Welp, that sure was Season 2, wasn’t it? Where do I even start to talk about this thing as a whole? How do you even begin to discuss something that’s simultaneously the same thing each week, but also at times a complete mess of inconsistencies?
I guess let’s revisit the core idea of the show. Bright-eyed innocent from isolated agrarian island gets skewed romantic perspective of American life from the bits and pieces of pop culture that made it that far afield. Said innocent travels in hopes of experiencing everything he’s “learned” about America, only to find that it’s both more and less than he hoped for. He shacks up with a distant relative who is at the outset of trying to forge his own destiny, but whose knowledge of American society is only at the technical level (this is how something “works”).

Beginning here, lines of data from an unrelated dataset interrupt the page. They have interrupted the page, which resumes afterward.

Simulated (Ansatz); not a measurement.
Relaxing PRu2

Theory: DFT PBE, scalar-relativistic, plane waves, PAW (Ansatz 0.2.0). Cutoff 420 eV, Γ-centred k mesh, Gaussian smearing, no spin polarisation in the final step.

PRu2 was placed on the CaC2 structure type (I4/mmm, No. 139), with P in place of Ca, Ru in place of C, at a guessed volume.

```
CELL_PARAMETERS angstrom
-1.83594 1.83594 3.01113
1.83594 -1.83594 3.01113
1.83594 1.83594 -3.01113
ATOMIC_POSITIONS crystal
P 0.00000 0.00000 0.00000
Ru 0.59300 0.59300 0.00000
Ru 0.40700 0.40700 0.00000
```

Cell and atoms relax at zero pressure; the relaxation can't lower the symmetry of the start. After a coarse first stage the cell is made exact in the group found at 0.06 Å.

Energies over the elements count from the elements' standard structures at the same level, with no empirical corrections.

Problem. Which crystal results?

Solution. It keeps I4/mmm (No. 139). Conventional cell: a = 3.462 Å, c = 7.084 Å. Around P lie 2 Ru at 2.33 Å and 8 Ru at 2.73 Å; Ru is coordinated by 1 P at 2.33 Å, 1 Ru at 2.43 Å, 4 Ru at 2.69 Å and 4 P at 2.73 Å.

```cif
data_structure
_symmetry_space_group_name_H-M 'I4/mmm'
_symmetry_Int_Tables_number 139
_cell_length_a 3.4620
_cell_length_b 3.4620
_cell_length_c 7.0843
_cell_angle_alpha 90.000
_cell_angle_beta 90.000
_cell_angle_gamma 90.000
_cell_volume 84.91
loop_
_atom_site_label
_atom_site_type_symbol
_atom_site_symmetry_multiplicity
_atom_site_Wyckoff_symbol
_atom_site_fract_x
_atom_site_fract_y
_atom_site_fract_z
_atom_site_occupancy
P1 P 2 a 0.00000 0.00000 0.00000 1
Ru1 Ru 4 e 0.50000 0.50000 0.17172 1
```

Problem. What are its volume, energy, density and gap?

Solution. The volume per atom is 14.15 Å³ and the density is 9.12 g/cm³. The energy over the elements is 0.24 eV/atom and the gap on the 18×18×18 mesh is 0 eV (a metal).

The foreigner’s knowledge is superficial in that he only sees the output, but not the inner workings of a complex modern society; the native (the product of that society) has come to believe that systems and rules govern everything, and mastery of them, finding the right fulcra and levers, will gain him success. One needs guidance through something more complex than feudalism, sheepherding, and barter systems; the other needs guidance into the inner workings of the human psyche.
So maybe let’s start by judging the episodes on how well they get across some part of that? We’ll look at Larry first. Larry Appleton, as we’ve seen, wants to know that he has control over whatever situation he’ll be in, whether it’s through preparation (“Hello Baby”, “Babes in Babylon”, “Trouble in Paradise”) or manipulation of others (“Hunks Like Us”, “Since I Lost My Baby”, “Tux For Two”, “Snow Way to Treat a Lady”). He constantly meets with failure, either of his way of thinking (turns out babies are just going to pop out when they want to) or of his methods themselves (lies to impress women eventually unravel).
He’s always trying to gain something a little past what he’s had before: sometimes it’s a pretty woman, sometimes it’s a better job, but there always seems to be a materialistic bent to it. He tries to impress women with food, either cooked by himself or at a fancy restaurant, or with Bruce Springsteen tickets. He’s also very proud of his belongings, such as his childhood bicycle; see also how disappointed he was by the gift of a potato clock.
Balki, on the other hand, comes from a society without much material luxury; in fact, the livelihoods of most Myposians seem to depend on what material goods they have (“Beautiful Dreamer”, where if they’re not ready with all of the wool when the buyer comes by, they’re boned for a whole year). Other than being somehow fed a constant stream of American pop culture, Balki’s existence has been mainly wrapped up in other people.
It’s been established that, in communities that occupy lower socioeconomic strata, that sharing of new wealth is much more common. For instance, if someone were to win the lottery, they would share their winnings with other members of the community because if they don’t, they might not be on the receiving end of someone else’s luck. So Balki freely offers his time (“Two Men and Cradle”), his efforts (“Falling in Love Is…”), his apartment (“Hello Baby”), and ultimately risks his life (“Snow Way to Treat a Lady”), without hope of being paid back at all. While Larry assumes bad intentions on the part of others automatically, Balki assumes the best.
So what do these cousins do for each other in Season 2?
Larry helped Balki:
learn that love doesn’t come quickly, and not everyone’s honest (“Falling in Love Is…”)
learn to consider the needs of animals (“Dog Gone Blues”)
learn that sometimes you don’t have to achieve everything to be a success (“The Rent Strike”)
learn that physical presence isn’t the only way to help others (“Beautiful Dreamer”)
Balki helped Larry:
find his own strengths (“The Rent Strike”; “Can I Get a Witness?”; “Babes in Babylon”)
learn not to lie (“Ladies and Germs”; “Hunks Like Us”; “Snow Way to Treat a Lady”)
learn to just go with the flow and find meaning where he is (“Hello Baby”)
give other people approval when they seek it (“Falling In Love Is…”; “Hello, Elaine”)
So, okay, they help each other, but I do think it’s noteworthy that Balki’s missteps are usually from a place of good intentions, while Larry’s are not. Balki gives his heart and love too quickly, and Larry’s just a dirty fucking liar. Balki wants everyone to have everything they need, and Larry’s just an emotionally withholding asshole. Balki misses his mom, and Larry wants some hot poontang. I mean, come on, there was a whole two-parter towards the end of the season just to beat Larry down about his lying habit and establish Balki as a (symbolically) angelic character.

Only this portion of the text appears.